HSBC signs up for new $1bn natural capital investment fund

If successful

The fund, due to launch next year, will aim to raise $1bn to finance “a diverse range of activities that preserve, protect and enhance nature over the long-term, and address climate change”.

Included in this cohort of activities are projects seeking to restore coasts and forests; promote sustainable forest management and agriculture; protect wildlife and biodiversity, and boost carbon sequestration in marine and terrestrial habitats. Efforts to make fisheries more sustainable and to scale up regenerative models of agriculture will also receive funding.

Pollination said that it will evaluate each investment opportunity “against high environmental standards” to ensure that the portfolio delivers lasting positive environmental impact, without unintended negative consequences. This process will take several months and the potential for value creation, carbon sequestration and biodiversity benefits will be disclosed to prospective investors.

HSBC will become the first investor in the find and will encourage other organisations to follow suit. Should the initiative prove successful, Pollination has said that it will launch a carbon credit fund of up to $2bn, having already secured backing from HSBC. The fund would scale up nature-based carbon mitigation and sequestration projects.

“Clients are increasingly focused on environmental matters and this initiative is designed to help them achieve a financial return, while at the same time creating a positive impact on the world’s biodiversity,” HSBC Global Asset Management’s chief executive Nicolas Moreau said.

Funding nature

The announcement of the new fund comes shortly after the UK Government launched the first phase of its natural capital investment pilot scheme, funnelling funding millions of pounds towards four local projects which aim to restore wetlands and peatlands, reduce nitrate pollution and boost flood resilience.

The Government committed £10m in the Budget to support natural environment projects and to attract extra investment from 2021, through the Natural Environment Impact Fund. A further £5m has been allocated to the development of a natural capital assessment framework, intended to improve the data collection of how nature and biodiversity are used within the UK.

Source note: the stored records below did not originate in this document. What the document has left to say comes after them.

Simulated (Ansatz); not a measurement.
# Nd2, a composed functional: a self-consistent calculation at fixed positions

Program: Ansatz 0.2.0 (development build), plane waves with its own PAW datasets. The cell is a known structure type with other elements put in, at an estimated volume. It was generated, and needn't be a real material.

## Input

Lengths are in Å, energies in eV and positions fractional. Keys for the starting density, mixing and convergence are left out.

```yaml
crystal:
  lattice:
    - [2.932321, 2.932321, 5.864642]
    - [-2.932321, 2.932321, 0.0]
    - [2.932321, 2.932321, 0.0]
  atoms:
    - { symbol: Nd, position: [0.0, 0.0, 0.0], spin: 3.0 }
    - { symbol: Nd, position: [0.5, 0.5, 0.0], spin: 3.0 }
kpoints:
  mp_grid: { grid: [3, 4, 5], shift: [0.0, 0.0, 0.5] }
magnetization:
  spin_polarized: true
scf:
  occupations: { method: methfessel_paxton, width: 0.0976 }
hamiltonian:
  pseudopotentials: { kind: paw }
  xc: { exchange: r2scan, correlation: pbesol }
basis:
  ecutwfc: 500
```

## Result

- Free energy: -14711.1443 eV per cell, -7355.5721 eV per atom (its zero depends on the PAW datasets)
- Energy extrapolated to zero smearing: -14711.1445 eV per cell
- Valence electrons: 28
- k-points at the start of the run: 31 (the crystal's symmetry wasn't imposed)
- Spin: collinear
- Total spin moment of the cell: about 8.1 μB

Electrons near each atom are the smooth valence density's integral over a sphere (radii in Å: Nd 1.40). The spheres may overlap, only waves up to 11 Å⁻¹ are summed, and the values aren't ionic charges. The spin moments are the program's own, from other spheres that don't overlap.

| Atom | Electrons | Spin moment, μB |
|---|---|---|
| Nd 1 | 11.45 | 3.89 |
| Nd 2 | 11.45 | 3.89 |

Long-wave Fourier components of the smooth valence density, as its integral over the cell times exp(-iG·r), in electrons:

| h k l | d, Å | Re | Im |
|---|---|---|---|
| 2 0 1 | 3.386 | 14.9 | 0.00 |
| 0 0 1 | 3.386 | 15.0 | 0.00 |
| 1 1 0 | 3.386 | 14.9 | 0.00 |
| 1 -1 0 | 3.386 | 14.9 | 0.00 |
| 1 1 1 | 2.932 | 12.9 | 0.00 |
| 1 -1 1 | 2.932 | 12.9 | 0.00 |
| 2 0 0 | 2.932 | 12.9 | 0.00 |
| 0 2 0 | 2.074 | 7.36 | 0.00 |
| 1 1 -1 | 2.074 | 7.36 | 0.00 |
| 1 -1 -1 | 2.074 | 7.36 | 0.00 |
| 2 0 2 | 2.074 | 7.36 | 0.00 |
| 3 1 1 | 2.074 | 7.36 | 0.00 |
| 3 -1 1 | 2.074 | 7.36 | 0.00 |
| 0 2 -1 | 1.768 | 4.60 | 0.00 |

These moves come as the UK Government is participating in efforts to create a Task Force for Nature-related Financial Disclosures (TNFD), along with 10 major banks, the swiss government, WWF and Global Canopy.

Elsewhere, the global market for ‘blue finance’ is expanding alongside the market for terrestrial nature-based climate solutions. Credit Suisse partnered with The World Bank to issue a $28.6m (£22.2m) bond aimed at financing the protection and restoration of fresh and saltwater resources and habitats late last year, building on The World Bank’s first water and ocean stewardship bond in 2018.

The UN is currently working to develop a Paris-style deal for nature, uniting nations and states in averting the Earth’s sixth mass extinction. At present, the draft deal would require 30% of the world’s habitats to be restored. According to a joint piece of research from more than 100 economists and scientists, meeting this target would deliver a $50bn boost to the global economy, with nations reaping economic benefits five times greater than the initial costs of conservation and restoration.

As for HSBC, the announcement comes as the bank is facing climate protests from the Sunrise Movement and Brandalism. HSBC has, according to the Funding Climate Chaos report, invested £67bn in fossil fuels since 2015. According to a separate report from NGO, HSBC is the second-highest fossil fuel financer in Europe, behind Barclays. The bank announced in April 2018 that it would “stop financing new coal-fired power in all countries around the world”, excluding Bangladesh, Indonesia and Vietnam.

Sarah George

Comments (1)

  1. Andy Kadir-Buxton says:

    HSBC have to mend their ways, a few years ago I gave them tips on how to cut CO2 emissons as part of a Christian Aid campaign and they did nothing. We have to be sceptical of companies acting for profits rather than what is right.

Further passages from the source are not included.